[Chapter 7] 7.2 Text Processing

7.2 Text Processing

The enormous popularity of Perl is due in large part to its sophisticated text processing capabilities. A single Perl command can replace dozens of PL/SQL INSTR and SUBSTR operations. Additionally, Perl's pattern matching capabilities are well suited for processing and validating the text entered into HTML forms.

The PL/SQL toolkit has two packages that bring a subset of these capabilities to PL/SQL. The first, OWA_TEXT, manipulates large chunks of text. The second, OWA_PATTERN, allows developers to use sophisticated search patterns to perform many of the text operations found in Perl.

Beyond their mere utility, these two packages are interesting examples of good package design. OWA_TEXT is similar to the abstract datatypes described in Chapter 6, PL/SQL . OWA_PATTERN builds on OWA_TEXT to create dozens of variations of the search and replace procedure, each useful in particular circumstances.

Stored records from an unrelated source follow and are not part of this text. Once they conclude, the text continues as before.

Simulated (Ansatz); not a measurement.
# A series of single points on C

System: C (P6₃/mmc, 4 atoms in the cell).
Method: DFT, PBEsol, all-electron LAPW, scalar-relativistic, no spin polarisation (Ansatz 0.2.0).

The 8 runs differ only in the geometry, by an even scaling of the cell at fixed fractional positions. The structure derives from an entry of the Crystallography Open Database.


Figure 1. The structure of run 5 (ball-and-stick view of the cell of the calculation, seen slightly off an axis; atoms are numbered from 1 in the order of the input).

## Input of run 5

7.2.1 OWA_TEXT: Representing Text

The largest PL/SQL string can contain 32,767 characters. Unfortunately, there are many cases where we might like to process larger chunks of text. A document indexing system, for example, must almost certainly process files much larger than 32K.[ 1 ] The OWA_TEXT package overcomes the 32K limitation by breaking text streams into smaller pieces that are stored as elements in a PL/SQL array.

[1] The human resources dress code guidelines at some companies probably exceed a megabyte.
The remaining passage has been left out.